Replies from: sixes_and_sevens
comment by sixes_and_sevens · 2014-10-30T10:48:36.251Z · LW(p) · GW(p)

(Redirected here from "2019 Cannibal Flashmob Incident")

comment by snarles · 2014-10-29T13:54:57.509Z · LW(p) · GW(p)

Simulated dream state experiments

Simulated dream state experiments (SDSEs) are computer simulation experiments involving simulated humans sentiences in a dream state. Since the passing of the Banford agreement (1) in 2035, SDSEs are the exclusive means of ethically conducting simulation experiments of simulated human sentiences without active consent (2), although contractual consent (3) is still universally required for SDSEs. SDSEs have widespread scientific, commercial, educational, political, military and legal purposes. Scientific studies using SDSEs have been used to develop accelerated dream learning techniques; SDSEs are also employed as part of the scientific process itself, as a means of controlling creative hypothesis bias (4). Commercial applications of SDSEs include screening of job applicants and simulated consumer testing. Simulated ordeals are a major use of SDSEs in legal, political, and military contexts, for the purpose of enforcing the ethical integrity or good faith of the subject.

Scientific status

SDSEs are widely accepted within the scientific community as a valid substitute for waking-state simulations. The rapid development of silicooneirology (5) provided the necessary understanding to influence dream states with a high degree of control, including fine control of the subject's degree of lucidity. In a series of studies [1], [2], Walker et al. demonstrated high correlation between the behavior of one simulated set of subjects participating in a battery of waking-state simulated experiments and an identical set of copies participating in the equivalent SDSEs.

Controversy

SDSEs are still banned in the European Union and in most Latin American countries. Additionally, most religious organizations are against SDSEs. Pope Clementine VIII has stated that the use of SDSEs conflicts with the concept of faith.
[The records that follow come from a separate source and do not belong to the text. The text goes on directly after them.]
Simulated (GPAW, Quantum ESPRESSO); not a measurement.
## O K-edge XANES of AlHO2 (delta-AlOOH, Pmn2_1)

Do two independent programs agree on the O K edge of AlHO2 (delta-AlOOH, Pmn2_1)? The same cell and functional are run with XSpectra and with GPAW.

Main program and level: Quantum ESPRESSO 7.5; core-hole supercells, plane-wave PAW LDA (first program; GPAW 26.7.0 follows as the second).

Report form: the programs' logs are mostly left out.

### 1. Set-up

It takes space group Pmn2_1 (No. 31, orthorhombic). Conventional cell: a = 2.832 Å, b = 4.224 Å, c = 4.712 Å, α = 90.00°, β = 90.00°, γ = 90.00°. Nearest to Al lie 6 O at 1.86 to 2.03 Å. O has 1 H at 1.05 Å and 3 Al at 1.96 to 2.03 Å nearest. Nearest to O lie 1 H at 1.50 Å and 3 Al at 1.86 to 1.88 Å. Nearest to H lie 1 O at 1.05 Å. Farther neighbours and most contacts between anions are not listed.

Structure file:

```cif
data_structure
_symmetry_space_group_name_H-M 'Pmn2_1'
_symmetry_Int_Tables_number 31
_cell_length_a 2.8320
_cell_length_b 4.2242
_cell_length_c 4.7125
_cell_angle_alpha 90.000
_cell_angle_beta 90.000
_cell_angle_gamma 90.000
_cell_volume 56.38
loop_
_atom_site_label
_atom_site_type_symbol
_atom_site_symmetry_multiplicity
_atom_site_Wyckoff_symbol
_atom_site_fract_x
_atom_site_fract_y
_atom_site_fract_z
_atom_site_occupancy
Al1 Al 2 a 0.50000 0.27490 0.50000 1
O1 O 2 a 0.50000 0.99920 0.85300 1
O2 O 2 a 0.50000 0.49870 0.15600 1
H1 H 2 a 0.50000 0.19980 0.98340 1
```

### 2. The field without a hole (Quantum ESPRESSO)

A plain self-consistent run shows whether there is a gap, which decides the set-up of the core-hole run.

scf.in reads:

A number of international scandals have erupted over the alleged use of SDSEs as a torture mechanism [3],[4]. Such abuse of SDSEs is considered a war crime by the updated Geneva convention.

Critics of SDSEs point out that the widespread acceptance of SDSEs is due to the universal emotional tendency of humans to devalue dream experiences as being "unreal." However, SDSEs differ from natural dreams due to the external manipulation of the dream state. The status of SDSEs with long subjective time frames is also commonly disputed.

Author Jose Hernandez specifically criticized the effect of randomized SDSEs, especially simulation ordeals, on everyday life, in his book "Simulation Shock." Hernandez argues that the ubiquity of SDSEs creates a sense of continual unease as to whether or not one is participating in an SDSE at any given moment. However, surveys conducted by sociologists [4], [5] find a general increase in self-reported happiness levels in employees at companies which began the use of randomized SDSEs.

(1): Bandford agreement: A provision of the UN council of human rights prohibiting the simulation of simulated human sentiences without active consent, even if contractual consent was given.

(2): Active consent: In the context of experiments on simulated human sentiences, active consent refers three conditions: 1. the subjects are aware of their simulated nature, 2. the subjects have the right to end the simulation at any time, 3. the subjects have the means to communicate to end the simulation at all times to the experimenters.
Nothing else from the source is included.